I might agree that for very small icons (eg: targeting a ~VGA or 800x600 to maybe 1024x76 phone screen) hand painted bitmap graphics might be best... but shouldn't it be enough to ship 16x16 (or whatever) icons along with vector graphics for high-resolution screens? And if it's too slow to live-render the graphics, how about rendering custom icon sets (etc) on install - using the gpu, and then cache on the device?
SVGs are a problem because they don't have a "preferred size" parameter. On Xcode you can use PDF files for icons (which are much like SVG, but state "all my points are relative to the size WxH). Once you have that you can make pixel-perfect icons that are always rendered sharply.
The catch is that Xcode compiles all those PDFs to PNGs before bundling them into the .ipa, so in the end you have a bitmap either way...
pcwalton's project Pathfinder (https://github.com/pcwalton/pathfinder) may eventually lead to an efficient GPU-based vector renderer, which would make this feasible.
I mean, it's feasible now; plenty of folks use vector rendering: Caching the result makes the CPU rendering much easier to deal with. The GPU would really help more with animations and dynamically constructed vectors.

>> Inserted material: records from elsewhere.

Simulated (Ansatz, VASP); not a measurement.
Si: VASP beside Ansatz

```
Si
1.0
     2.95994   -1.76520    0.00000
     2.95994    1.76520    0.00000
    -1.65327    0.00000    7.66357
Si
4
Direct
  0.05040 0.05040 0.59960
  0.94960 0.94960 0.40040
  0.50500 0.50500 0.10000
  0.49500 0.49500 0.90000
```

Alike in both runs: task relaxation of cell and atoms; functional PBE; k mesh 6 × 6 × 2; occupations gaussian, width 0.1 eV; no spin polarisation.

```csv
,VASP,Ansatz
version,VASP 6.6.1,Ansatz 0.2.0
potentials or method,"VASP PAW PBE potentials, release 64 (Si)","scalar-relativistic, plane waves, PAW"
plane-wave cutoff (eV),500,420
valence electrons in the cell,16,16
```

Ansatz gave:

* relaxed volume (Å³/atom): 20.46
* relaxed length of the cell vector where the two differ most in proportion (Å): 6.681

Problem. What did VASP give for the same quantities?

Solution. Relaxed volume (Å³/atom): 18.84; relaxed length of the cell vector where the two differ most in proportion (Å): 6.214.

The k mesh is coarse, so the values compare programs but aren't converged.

In any case, I suspect something like lyon (https://github.com/nical/lyon) would be a better fit than pathfinder, which is both a) not super portable and b) very focused on rendering text, which it does very well.
Thanks for indicating lyon, that looks very nice. I mentioned Pathfinder because path rendering on GPU is important on mobile devices (battery and heat concerns).
As of iOS 11/Xcode 9 vector images are supported which is quite nice. It may still convert to PNG for backwards compatibility though, I’m not sure if App thinning discards the PNG for iOS 11 devices.
Android starts to use it more and more. At least where it makes sense : icons and simple illustrations.
From discussions with iOS colleagues it seems that Android has seen a way stronger push for vector assets.
Probably because from day one the OS and SDK has been designed for unknown displays at compile time.
I'm not sure about iOS, but on Android the reason is the cost penalty of rasterizing larger icons and images on the fly. There's also some fragmentation with differing levels of SVG support on different OS levels. As a result, SVG is limited.
"some fragmentation..." That's like calling the ocean a bit wet! The experience of learning to code on Android revolves a great deal around dealing with that fragmentation.
I was specifically referring to the level of SVG support, which is constant across given OS versions, not per device like the fragmentation in old camera hardware abstraction layer implementations.
In that sense, the only reason there would be more fragmentation in SVG support on Android than iOS is that it can be harder to upgrade Android devices that did not come from Google.
As someone who has spent a lot of time with SVG, I can assure you there are very wide discrepancies in how the same file renders even using different tools on the same platform, let alone cross platform.
However, they usually are designed around a target size. And it's quite possible that, scaled too small, much of the detail is lost. Hence why you'd still want different vector files for different resolutions.
Considering the topic of this post (apps), I would argue assets are usually designed around a physical size of the image; even when you have multiple target display sizes, it becomes a part of the requirements to design assets the way that looks decent on all phones. Moreover, I find this whole branch of discussion a bit funny because assets are already designed to be high res and later downscaled for target dimensions, so simply using vectors literally just pushes that task to phone instead of build server.